Not only is this second kind of effeminacy far less visible, it is also far more widespread. And it is the actual cause of all our troubles. It is the premier hazard in all of this.

The Effeminacy of Silence

We have had multiple stories we could use to illustrate how this works, three a day on average, but let me just pick one of the gaudier ones—drag queens in the kids’ section of our libraries. There are three basic kinds of characters in these stories. First, we have the drag queens grooming the little kids, and the lesbian librarians who set it all up. Second, we have a goodly number of Joe Six-packs, watching the news about this latest travesty as it comes on the 48 television sets at their favorite sports bar, with all of them saying, “What the hell?!” or the rough equivalent. And then third, we have the effeminacy of silence everywhere else.

You don’t need to be light in your loafers to be effeminate. You don’t need to teach a queer treasure workshop at Revoice. You don’t need to put on your face paint and wig, and go leer over the top of the book you are reading to prepubescent boys at the library. You don’t need to trail around clouds of epicene rainbow ambiguity.

All you really need is the effeminacy of silence. Head down, mouth shut. Every eye closed—no, wait. That’s a different drill, but not unrelated. Back to the point.
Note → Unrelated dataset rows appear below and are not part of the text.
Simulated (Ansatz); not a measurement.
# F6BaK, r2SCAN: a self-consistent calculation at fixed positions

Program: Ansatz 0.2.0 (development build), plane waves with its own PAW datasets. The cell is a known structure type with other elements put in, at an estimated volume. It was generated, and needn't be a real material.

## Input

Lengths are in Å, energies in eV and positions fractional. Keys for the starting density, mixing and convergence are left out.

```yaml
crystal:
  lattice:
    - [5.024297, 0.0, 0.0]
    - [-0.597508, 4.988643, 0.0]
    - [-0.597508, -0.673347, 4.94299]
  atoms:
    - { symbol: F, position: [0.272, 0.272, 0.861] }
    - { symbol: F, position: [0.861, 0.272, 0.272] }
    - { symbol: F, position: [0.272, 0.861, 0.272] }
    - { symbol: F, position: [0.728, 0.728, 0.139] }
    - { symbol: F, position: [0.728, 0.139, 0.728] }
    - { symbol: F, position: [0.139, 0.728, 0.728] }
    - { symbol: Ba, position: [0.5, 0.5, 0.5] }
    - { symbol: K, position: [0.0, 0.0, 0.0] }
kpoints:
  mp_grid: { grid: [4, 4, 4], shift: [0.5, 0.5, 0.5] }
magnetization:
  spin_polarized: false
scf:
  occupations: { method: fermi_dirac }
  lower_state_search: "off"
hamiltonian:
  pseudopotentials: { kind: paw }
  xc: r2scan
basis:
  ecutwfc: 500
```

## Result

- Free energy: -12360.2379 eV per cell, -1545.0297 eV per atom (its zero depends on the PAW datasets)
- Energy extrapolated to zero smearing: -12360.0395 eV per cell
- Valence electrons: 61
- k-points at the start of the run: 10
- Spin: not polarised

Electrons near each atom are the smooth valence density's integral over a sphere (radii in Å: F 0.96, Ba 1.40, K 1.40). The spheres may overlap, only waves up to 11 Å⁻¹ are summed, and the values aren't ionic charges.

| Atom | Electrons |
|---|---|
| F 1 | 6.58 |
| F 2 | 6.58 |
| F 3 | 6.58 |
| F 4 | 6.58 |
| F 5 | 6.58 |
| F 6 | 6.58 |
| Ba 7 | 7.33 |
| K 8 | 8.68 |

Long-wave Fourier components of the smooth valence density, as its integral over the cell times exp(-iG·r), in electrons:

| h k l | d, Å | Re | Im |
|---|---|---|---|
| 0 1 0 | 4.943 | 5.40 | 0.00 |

Our real problem, therefore, is not all the effeminacy we can see—and we are seeing quite a bit more of it, are we not? The problem is the vast multitude of effeminates who could stop it but who are letting this happen.

Masculine Love Fights

Suppose a man is walking downtown with his wife, and they are accosted by some thugs. The thugs take the wife’s purse, rifle through it, make rude comments to her, mess with her hair, and generally act like they are thinking of doing a whole lot worse than that. Suppose also that her husband is standing off to the side, saying things like, “Gentlemen, this is genuinely distressing. There is no need for this. I must register a protest in the strongest possible terms.” What we should do, confronted with a spectacle like that, is to say—in the strongest possible terms—that such a man doesn’t love his wife, no matter how emotionally distressed he might be over her unhappy circumstances.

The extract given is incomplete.